In Defense of Fanfiction (or, The Nerdiest Thing I Have Ever Written)

There is this Very Popular Book Series that is being turned into what will most likely be an Equally Popular Movie Series. The first of these movies came out yesterday.  I don’t care about these books at all. The little bits that I read I didn’t like very much because I don’t think they were written particularly well.

There is a lot of valid criticism to be made about the Very Popular Book Series. All of it has all been said with varying degrees of eloquence. I understand and agree with most. The hate over the fact that this series started out as “Bad Twilight Fanfiction” is what gets my nerd hackles riled up.
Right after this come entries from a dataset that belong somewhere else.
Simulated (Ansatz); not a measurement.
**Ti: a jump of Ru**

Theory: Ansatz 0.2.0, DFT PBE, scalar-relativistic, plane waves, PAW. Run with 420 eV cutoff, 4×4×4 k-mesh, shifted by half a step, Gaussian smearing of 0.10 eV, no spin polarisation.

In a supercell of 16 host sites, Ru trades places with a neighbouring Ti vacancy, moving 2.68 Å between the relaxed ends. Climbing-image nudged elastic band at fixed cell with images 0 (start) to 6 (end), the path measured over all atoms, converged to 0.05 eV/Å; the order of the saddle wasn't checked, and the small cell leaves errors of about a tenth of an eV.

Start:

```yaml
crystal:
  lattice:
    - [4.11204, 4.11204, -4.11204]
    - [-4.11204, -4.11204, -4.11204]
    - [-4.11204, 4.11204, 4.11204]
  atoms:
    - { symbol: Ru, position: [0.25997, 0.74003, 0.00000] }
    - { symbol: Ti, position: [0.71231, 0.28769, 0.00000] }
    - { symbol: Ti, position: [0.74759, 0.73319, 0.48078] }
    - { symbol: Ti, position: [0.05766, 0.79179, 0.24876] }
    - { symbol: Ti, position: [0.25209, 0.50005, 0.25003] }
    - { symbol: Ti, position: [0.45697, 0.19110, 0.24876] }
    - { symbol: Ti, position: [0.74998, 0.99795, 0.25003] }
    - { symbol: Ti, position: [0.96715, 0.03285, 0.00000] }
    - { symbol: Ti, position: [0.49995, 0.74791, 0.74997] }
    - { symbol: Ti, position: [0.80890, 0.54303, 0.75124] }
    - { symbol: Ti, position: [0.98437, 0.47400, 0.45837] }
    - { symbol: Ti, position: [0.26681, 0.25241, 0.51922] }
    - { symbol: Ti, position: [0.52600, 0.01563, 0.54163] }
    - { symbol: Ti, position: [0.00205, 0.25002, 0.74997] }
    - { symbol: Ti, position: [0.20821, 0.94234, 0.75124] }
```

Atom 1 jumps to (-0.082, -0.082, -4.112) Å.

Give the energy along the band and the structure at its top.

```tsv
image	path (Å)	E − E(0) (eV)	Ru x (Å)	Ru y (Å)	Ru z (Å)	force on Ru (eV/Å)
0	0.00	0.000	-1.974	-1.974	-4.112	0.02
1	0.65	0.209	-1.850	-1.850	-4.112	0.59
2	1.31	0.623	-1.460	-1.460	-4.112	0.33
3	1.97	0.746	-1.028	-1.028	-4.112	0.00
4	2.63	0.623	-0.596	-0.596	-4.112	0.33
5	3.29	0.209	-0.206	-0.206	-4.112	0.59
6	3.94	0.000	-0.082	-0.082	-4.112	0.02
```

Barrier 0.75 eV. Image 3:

As Carl Sagan would tell you, every story begins at the beginning of the universe. Back at the beginning of when stories were being told, back before we wrote or chiseled or painted, stories belonged to everyone. I mean that once a story was told it would be retold in different ways by everyone who heard it, of course. But I also mean that anyone could come up with and tell their own story. You didn’t have to be a good storyteller. You didn’t have to be clever, or know the right people, or have enough money to become well educated.  You just had to open your mouth.  Whether or not anyone heard you is a different story.

It might have been harder to get your fanfiction read before the internet, when you had to know about fan zines and how to get copies of them. Now all you need is an internet connection, which you can get at the public library. Thirteen year olds write fanfiction, as do adults. A large number of fanfiction writers are women, but there are also men out there. Yes, a lot of it is bad. Yes, a lot of it is as gross as you would expect. But the same can be said for any other type of storytelling. There are plenty of renowned  authors out there who just don’t speak to me. (Some of the students I am tutoring are reading Camus in their AP English class and are incredibly amused by my
response whenever he is brought up.)

But there is a lot of well written, blow-your-socks-off fanfiction out there, even if we call published riffs on someone  else’s work as “homage” and not fanfiction. May I suggest Harry Potter and the Methods of Rationality? (YMMV on this one- personally it is too “Textbooky” for me, but lots  of non-fanfiction readers like this one.) There have also been lovely character pieces on Luna Lovegood that left me more satisfied than Rowling’s “let’s give the weird outlier character the same happy ending as everyone else: she grows up, gets over some of her crazier theories and gets married to some dude, idk.” (memo to self: Write “Luna Lovegood: Squatch Hunter.”)

The value we sometimes place on other people’s favored type of storytelling often bothers me. We all can be too exclusionary- I, too, can’t help but scrunch my nose up when ever my mom watches “Real Housewives.” It happens when serious literary types get into “graphic novels” but still stick their  nose up at sweaty nerds reading their non-Watchmen superhero “comic books.”

It is why Anton Ego was so deplorable when he dismissed Gusteau’s cookbook based on it’s title, Anyone Can Cook.

Sure, dismiss a book for having started off as bad fanfiction, but don’t dismiss it just because it started off as fanfiction.

 

TLDR;

people are stuck up, yo

if anyone takes “Luna Lovegood: Squatch Hunter” away from me, I will hunt you down Liam Neeson Style.